Yes, a year. More than a year.
After the last post, I left Kansas and moved to southwestern Wyoming, where I wandered happily around the windswept ridges and plains, rediscovering the sense of freedom and wildness that wide open spaces afford. Maybe it was the fact that I no longer had to follow the same trail over and over and over again, loop loop loop, or maybe it was that there's so much public land there open for exploration, or maybe it's just that shrub-steppes, with their scraggly sage and wind-tattered skies, speak to me, sing to me in some way that other landscapes don’t. Oh, Wyoming.
Last summer slipped by too quickly, dream-like, rich with (now, admittedly, somewhat roseated) sunrises and thunderstorms, walks and hikes, camping and climbing trips to Idaho and Utah. Following a brief residency at Petrified Forest (a sort of recalibration of my geographic self. Pilot Rock!) and a spin through several deserts and forests, canyons and mountains, Arizona, New Mexico, Texas, Colorado -- many miles on my poor little car and memories planted in my traveler’s mind, -- I returned to the shrub-steppe of southwestern Wyoming and settled in for those long, lonely days of autumn.
That was the year. A year of walking, climbing, driving, skiing, waiting for winter to bloom into spring. A year of listening to the wind howl. (And oh, how the Wyoming wind howls. Haunted.)
A year spent not writing a blog.
So why now?
Well, I’ve left Wyoming. Moved south -- to western Colorado. After a full month, I'm still trying not to regret it. There are many factors, complex, intermingling: I was getting too comfortable, too complacent, yet at the same time feared that such beauty couldn't last; the snow would melt; the truth be uncovered,...good god, I don't know what possessed me to leave, my peripatetic self, running away...
There are some places -- Utah's red rock, with its panoply of fins and canyons, arches and spires; southeast Alaska's rainforest, with its moss-softened cedars and spruce, oyster-spitting shores -- that you just love, immediately and deeply, inexplicably, viscerally. There are others -- New Hampshire's White Mountains, with their granite outcrops and ivied halls; St. Petersburg, with its canals and museums, palaces and parks -- that you can learn to love, or at least like.
Then there are those that you try try try, perhaps too hard, to appreciate -- sorry, San Franscisco; sorry, Konza -- and just can’t. Cannot. Can not. Even though you really want to or ought to, you just can not, do not, will not.

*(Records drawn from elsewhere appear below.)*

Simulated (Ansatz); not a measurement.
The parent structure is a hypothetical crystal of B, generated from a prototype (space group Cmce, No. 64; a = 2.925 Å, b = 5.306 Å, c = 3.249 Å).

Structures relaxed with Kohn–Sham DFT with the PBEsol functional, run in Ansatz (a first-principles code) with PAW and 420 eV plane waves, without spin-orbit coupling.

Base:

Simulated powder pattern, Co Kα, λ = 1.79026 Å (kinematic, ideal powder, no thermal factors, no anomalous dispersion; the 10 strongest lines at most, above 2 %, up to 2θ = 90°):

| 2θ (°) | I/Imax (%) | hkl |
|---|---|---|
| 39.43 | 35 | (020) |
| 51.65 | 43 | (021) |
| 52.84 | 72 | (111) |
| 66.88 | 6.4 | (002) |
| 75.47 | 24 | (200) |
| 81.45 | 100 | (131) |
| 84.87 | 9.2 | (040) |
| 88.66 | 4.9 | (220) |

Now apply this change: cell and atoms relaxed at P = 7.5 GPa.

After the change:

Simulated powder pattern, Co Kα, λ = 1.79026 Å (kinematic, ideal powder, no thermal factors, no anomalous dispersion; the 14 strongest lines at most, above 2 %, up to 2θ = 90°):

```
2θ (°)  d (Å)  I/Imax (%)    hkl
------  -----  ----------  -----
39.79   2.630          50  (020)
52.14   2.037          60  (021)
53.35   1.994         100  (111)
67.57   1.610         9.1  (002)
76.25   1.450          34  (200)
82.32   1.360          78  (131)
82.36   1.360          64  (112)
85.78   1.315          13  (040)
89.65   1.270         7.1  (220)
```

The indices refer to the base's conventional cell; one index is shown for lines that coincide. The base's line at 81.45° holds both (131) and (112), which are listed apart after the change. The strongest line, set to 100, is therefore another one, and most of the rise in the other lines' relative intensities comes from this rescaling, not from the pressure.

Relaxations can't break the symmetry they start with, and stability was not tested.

So, now, Colorado, with its deep dark canyon and tangles of serviceberry-scrub oak (brown), its blue grouse and resident black bear (audacious), its music festivals (expensive) and farmers markets (not yet begun), its trucks and SUVs (loaded with ski- and bike-racks), its ubiquitous snow-capped peaks -- what kind of place are you?
I don’t know yet. That’s why I’m blogging again.
It’s a little like Tolstoy’s happy families vs. unhappy families conundrum: I loved Wyoming (when it wasn’t blizzarding), so could only write: “[Sorry, Ed Abbey,] this is the most beautiful place on earth. It’s even more beautiful this week than it was last week, more beautiful than I could have ever imagined. Beautiful, wild, beautiful, free, beautiful, [bitterly cold and windy,] beautiful, beautiful...” Blah blah blah. Pure feeling, pure sensation, pure beauty; not much thought in that.
But now -- now that I’m in a place that should be beautiful (a National Park, for goodness sake) and that should be wild (Congress designated it as such, more than a decade ago), I feel lost, bored, uninspired. The place feels barren, trammeled.
And what, if anything, can I do about it? Another experiment -- (how) can I learn to love a place?